"My qbe C frontend is actually written in myrddin which is a lot like rust/ocaml. To be honest, C is not well suited to places where there is adversarial input such as servers, but when it comes to logical correctness of code I do not see amazing benefits from languages like ocaml."
Did you mean two? Or did you come to new conclusions after that experience? Or did I misunderstand that entirely? ;)
There ARE benefits to correctness from better languages, just not as amazing as people think.
I'm just saying a vulnerability in C is just going to be an out of bounds exception in another language. both cases the code is not correct, one is just safer than the other when it comes to exploits.
Keep making more languages, we can't know for sure if we don't try.
I can see where you're going but I don't think it's correct. There are clearly cases where an error will mess you up whether it goes as far as in C or not. Other times, the language or tooling prevents the error before runtime to ensure correctness. Are you aware of the benefits of Design-by-Contract (Ada/Eiffel), static proving (SPARK), or dependent types (ATS), though? The correctness criteria you can encode in them can straight-up prevent errors at interface or algorithmic expression levels. Three of these have been used for low-level code with two often in real-time and one for an 8-bitter. Depending on automation or interactive use involved, the errors caught at compile-time can increase pretty far past what a basic, low-level, type system can do.
So, we already know we can knock out extra classes of errors with such languages. It was proven in theory and in the field. Using or improving them is just good engineering. We can also make more languages in trial-and-error discovery process to see if we find more benefits. Exceeding C's benefits, though, is already empirically proven to be worthwhile whether it's a Myrddin, a SPARK, or an ATS.
C code will continue to dereference pointers after object deallocation, access arrays out of bounds, and not complain about integer overflow. Even if input is not an RCE, you will silently get an incorrect result of computation. A safer language helps in cases other than security.
And there are newer languages that have this problem. I was shocked to see that I could produce a SIGSEGV in Nim within the first 15 lines of code that I wrote.

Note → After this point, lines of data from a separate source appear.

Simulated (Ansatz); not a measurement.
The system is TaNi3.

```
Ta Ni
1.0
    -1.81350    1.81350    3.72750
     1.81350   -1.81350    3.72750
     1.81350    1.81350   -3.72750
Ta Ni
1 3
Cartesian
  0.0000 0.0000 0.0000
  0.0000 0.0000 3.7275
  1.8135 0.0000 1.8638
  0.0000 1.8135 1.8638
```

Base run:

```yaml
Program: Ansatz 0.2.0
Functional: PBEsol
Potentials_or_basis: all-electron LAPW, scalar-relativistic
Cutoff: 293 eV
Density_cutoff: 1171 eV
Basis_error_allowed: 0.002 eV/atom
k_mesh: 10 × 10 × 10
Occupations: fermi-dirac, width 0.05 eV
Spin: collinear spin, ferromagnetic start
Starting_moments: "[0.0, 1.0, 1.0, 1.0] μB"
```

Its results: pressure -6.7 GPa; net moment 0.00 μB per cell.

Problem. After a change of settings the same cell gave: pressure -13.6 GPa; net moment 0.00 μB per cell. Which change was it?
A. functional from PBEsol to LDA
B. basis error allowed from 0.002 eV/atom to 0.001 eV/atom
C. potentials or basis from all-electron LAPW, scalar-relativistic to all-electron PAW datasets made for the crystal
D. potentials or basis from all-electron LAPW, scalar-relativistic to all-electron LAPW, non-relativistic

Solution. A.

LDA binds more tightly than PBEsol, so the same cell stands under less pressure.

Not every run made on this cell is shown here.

Why were you shocked? Is it because you're used to languages that prevent null values by default or do you have concerns about the safety of Nim because of this error?
Whatever the case, as far as I am aware, sooner or later Nim will prevent nil values by default.
A segfault on null is fine if the language defines it to be OK (i.e. dereferencing null is reliably a crash), but most environments that allow interacting with null (C, C++, LLVM IR) have dereferencing it be undefined behaviour, i.e. the compiler may optimise in ways that mean code that naively results in a null dereference/segfault do not do that and instead result in random memory corruption.
Note that Nim uses C as an intermediate language for compilation, so unchecked dereferences of possibly-null pointers are not memory safe.
Modifying Nim to perform a check before each dereference would be trivial. The reason this isn't done yet is because in practice unchecked dereferences do not cause random memory corruption, I have been using Nim for a while now and have never seen an instance where this was a problem.
Sure it is. It means your language and tooling allowed an unauthorized access that resulted in a segfault. Many don't. There's even system-level languages like Clay and Rust that can catch those things. Also, tools like Softbound+CETS neutralize them in C code. The category is called "temporal, memory safety."
Definitely a memory safety issue. Definitely worth preventing if possible. If not preventable, definitely worth handling better than mere segfaults.
No, it's the same as a .unwrap() in Rust, or malloc exiting when it fails. It means the language doesn't force you to handle all cases, not that it's "unsafe."
The point about it being like .unwrap is that the bug is a completeness bug.
My theory is that people have converted "memory unsafety can cause segfaults" into "segfaults are memory unsafe." Segfaults are actually the desired outcome, and initializing a pointer with null, instead of leaving it uninitialized is how that outcome is achieved.
The desired outcome is a program that either doesn't have the error or crashes safely with a report of exactly how it happened. Not segfaults or undefined behavior in general. The latter are simply one of the consequences of C's design and programming style than anything inevitable or ideal.
It's tradition that failures of a language's safety system to handle memory are "memory, safety issues." However, that they can be used for code injections in some scenarios is even more reason to think of them that way and make our languages prevent them where possible. Quick example:
Yeah, in C you could have a problem if there's a large object, but in that language you already have undefined behavior. Nim is not C, and bounds checking on arrays prevents that. (I am only skimming the docs, so tell me if that is incorrect.)
Segfaults can often be turned into an actual exploit; unwinding the stack cannot. It would be better to explicitly abort than to purposefully cause a segfault.
You are committing the exact generalization of segfaults=bad that I mentioned in the parent comment. Memory safety violations which cause segfaults can often be turned into an actual exploit. That does not mean the same thing as, "If A is a segfault, A can be turned into an exploit."
And it's not better to "explicitly" abort, because you get zero benefit from that. And because testing for null would be slow. (This is why JVM implementations often let it segfault.)
I didn't say that all segfaults are always security problems, just that the often are.
I think we'll have to agree to disagree here, though. Segfaults are memory safety problems, and unwrap is significantly different because it's not a memory safety problem.
You can "agree to disagree" about a definition, but we'll also have to agree to disagree on what properties the definition should have.
I'd say that language L is memory-safe, then a language M which is like L, except that some programs terminate earlier, should also be memory-safe. We'll have to "agree to disagree" about that.
I'd say a compiler's choice of behavior-maintaining implementation technique should not determine whether a language is memory-safe. We'll have to "agree to disagree" about that.
I'd say a definition of memory safety should correspond to some mutually relevant notions of being safe (with consequences around security and ease of debuggability), and that it shouldn't include some kinds of unrelated notions about termination safety while omitting other kinds of termination safety. We'll have to "agree to disagree" about that.
> I didn't say that all segfaults are always security problems, just that the often are.
My mistake, I assumed you were trying to make a point that had some bearing on the discussion.